Thus it goes with the book that came out some months ago about the revolution in the marketing of books, movies and music brought about by online shopping. The Longtail, by Chris Anderson, describes how in the old days a bookstore buyer would choose a tiny subset of available books and those were what we could read, while nowadays you can go on Amazon or whatever and buy anything - if it's out of print, Amazon will make it available through some used book dealer. (Aside: It isn't true that every important book is available. I have been trying for years to find a copy of Anna Koutsoyannis's essential text A Theory of Econometrics, which someone stole off my desk at work.)
Actually I haven't even read the long tail book. A while back my brother sent me the link to a 2004 article in Wired magazine that led to the book. In the article, Anderson cites the example of an once-obscure out-of-print book called Touching the Void about mountain climbing. After the success of Jon Krakauer's Into Thin Air, people started buying Touching the Void, mostly because of reader reviews on Amazon. It was reprinted and ended up outselling Into Thin Air.
About music sales, he cites an online music marketing business called Rhapsody, which in 2004 provided hundreds of thousands of songs - all of which were downloaded. The cost of delivering a small and big seller is the same, so it makes sense for companies like Rhapsody to have as much variety as possible. Anderson compares this to old-style retailers like Wal-Mart:
As egalitarian as Wal-Mart may seem, it is actually extraordinarily elitist. Wal-Mart must sell at least 100,000 copies of a CD to cover its retail overhead and make a sufficient profit; less than 1 percent of CDs do that kind of volume.
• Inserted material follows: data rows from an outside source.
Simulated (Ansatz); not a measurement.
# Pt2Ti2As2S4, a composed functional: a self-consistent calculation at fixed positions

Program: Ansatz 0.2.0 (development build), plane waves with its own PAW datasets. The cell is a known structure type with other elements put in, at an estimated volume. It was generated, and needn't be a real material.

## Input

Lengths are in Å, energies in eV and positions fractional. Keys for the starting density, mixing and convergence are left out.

The "long tail" is the demand for the obscure items which didn't use to be available, but which now are not only available, but profitable. If there are only a few people in every US city who want to buy old copies of Dr. Who, that adds up to a lot of sales for a web site that offers it. Anderson's publisher writes in the book description, "After a century of obsessing over the few products at the head of the demand curve, the new economics of distribution allow us to turn our focus to the many more products in the tail, which collectively can create a new market as big as the one we already know." This changes the business of marketing, pricing and licensing. But it has other implications for society, many of which aren't understood yet.
1 comment:
You think I'm grumpy about lawyerbots? Wait until I get started on the Long Tail. Not only does it ignore Chapter 9 of my book, which is obviously a cardinal sin, but I think it is barking up almost completely the wrong tree. Next week, perhaps.
(Disclaimer: like you, I've read the original article, but not the whole book. But I live way down in the long tail, which Chris Anderson does not, so I know what it looks like down in these parts.)